July 23, 2011

Selected Quotes from 'As I Lay Dying,' by William Faulkner

For those of you who have not read As I Lay Dying, I would highly recommend it. William Faulkner is absolutely brilliant, although I have a preference, as he writes primarily about those of the South. Do not be fooled by the title. This is not some macabre, cheap-angst, existential story. This is an incredibly rich, layered, and calculated presentation of the psyche of a family. Not to mentioned its often listed as one of the best works of American fiction. Ever. 

Published in 1930, the book tells the story in a sort of disjunctive fashion, changing viewpoints every chapter to create a quilt of a whopping 59 chapters, and 15 different perspectives. The story traces the journey of the Bundren family after their mother's death, and their attempt to transport her coffin across the county to her intended burial grounds. 

Below are some of my favorite quotes. Some really resonate with me, and others are simply beautiful. I intend to read the book again in the near future so that I can rake the pages for more significance this time, unhindered by a search for plot and cohesiveness. Also, I put the page numbers, which I only just realized is completely useless unless you read the exact edition that I did. Regardless, in any publication, the page number should get you to right around where it would be normally, should you desire to read direct source. I have also put the narrator to each given chapter next to each quote, which would the add to the phrase's intent and comprehension:

p.38, Vardaman: “I am not crying now. I am not anything. Dewey Dell comes to the hill and calls me. Vardaman. I am not anything. I am quiet.”
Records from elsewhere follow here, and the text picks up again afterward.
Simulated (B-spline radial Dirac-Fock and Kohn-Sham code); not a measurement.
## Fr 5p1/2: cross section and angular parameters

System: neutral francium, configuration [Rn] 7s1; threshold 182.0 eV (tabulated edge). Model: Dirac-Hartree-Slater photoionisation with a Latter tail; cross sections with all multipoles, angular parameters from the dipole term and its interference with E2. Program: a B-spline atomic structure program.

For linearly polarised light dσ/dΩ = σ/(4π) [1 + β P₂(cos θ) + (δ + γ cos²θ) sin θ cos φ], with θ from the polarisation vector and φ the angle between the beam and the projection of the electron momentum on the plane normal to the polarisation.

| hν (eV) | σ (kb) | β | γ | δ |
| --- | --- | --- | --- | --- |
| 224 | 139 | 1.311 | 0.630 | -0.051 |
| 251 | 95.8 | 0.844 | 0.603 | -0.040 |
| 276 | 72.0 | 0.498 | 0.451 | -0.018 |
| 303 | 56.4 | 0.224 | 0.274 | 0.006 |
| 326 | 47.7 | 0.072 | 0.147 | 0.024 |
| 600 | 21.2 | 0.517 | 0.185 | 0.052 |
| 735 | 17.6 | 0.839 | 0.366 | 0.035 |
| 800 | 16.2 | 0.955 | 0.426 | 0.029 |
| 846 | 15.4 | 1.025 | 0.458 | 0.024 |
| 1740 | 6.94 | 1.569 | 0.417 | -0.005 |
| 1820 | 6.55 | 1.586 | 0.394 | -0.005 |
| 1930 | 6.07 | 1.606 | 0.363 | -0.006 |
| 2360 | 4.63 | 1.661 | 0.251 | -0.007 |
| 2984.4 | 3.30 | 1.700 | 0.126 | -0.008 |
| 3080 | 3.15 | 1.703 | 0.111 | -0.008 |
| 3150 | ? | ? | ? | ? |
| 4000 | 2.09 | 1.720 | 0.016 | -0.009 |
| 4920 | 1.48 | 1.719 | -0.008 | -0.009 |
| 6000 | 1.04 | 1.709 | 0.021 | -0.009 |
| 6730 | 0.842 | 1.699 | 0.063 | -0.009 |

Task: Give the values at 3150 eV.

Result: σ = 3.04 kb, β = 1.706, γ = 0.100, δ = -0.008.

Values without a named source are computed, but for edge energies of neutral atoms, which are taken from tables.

p.41, Dewey Dell: “I feel my body, my bones and flesh beginning to part and open upon the alone, and the process of coming unalone is terrible.”

p.42, Dewey Dell: “I feel like a wet seed wild in the hot blind earth.”

p.93, Darl: “…he and I look at one another with long probing looks, looks that plunge unimpeded through one another’s eyes and into the ultimate secret place where for an instant Cash and Darl crouch flagrant and unabashed in all the old terror and the old foreboding, alert and secret and without shame. When we speak our voices are quiet, detached.”

p.117, Addie: “And then he died. He did not know he was dead. I would lie by him in the dark, hearing the dark land talking of God’s love and His beauty and His sin; hearing the dark voicelessness in which the words are the deeds, and the other words that are not deeds, that are just the gaps in people’s lacks, coming down like the cries of geese out of the wild darkness in the old terrible nights, fumbling at the deeds like orphans to whom are pointed out in a crowd two faces and told, That is your father, your mother.”

p.140, Darl: “If you could just ravel out into time. That would be nice. It would be nice if you could just ravel out into time.”

p.153, Darl: “The back of Jewel’s shirt, where it touches him, stains slow and black with grease. Life was created in the valleys. It blew up onto the hills on the old terrors, the old lusts, the old despairs. That’s why you must walk up the hills so you can ride down.”

p.157, Cash: “Sometimes I aint so sho who’s got ere a right to say when a man is crazy and when he aint. Sometimes I think it aint none of us pure crazy and aint none of us pure sane until the balance of us talks him that-a-way. It’s like it aint so much what a fellow does, but it’s the way the majority of folks is looking at him when he does it.”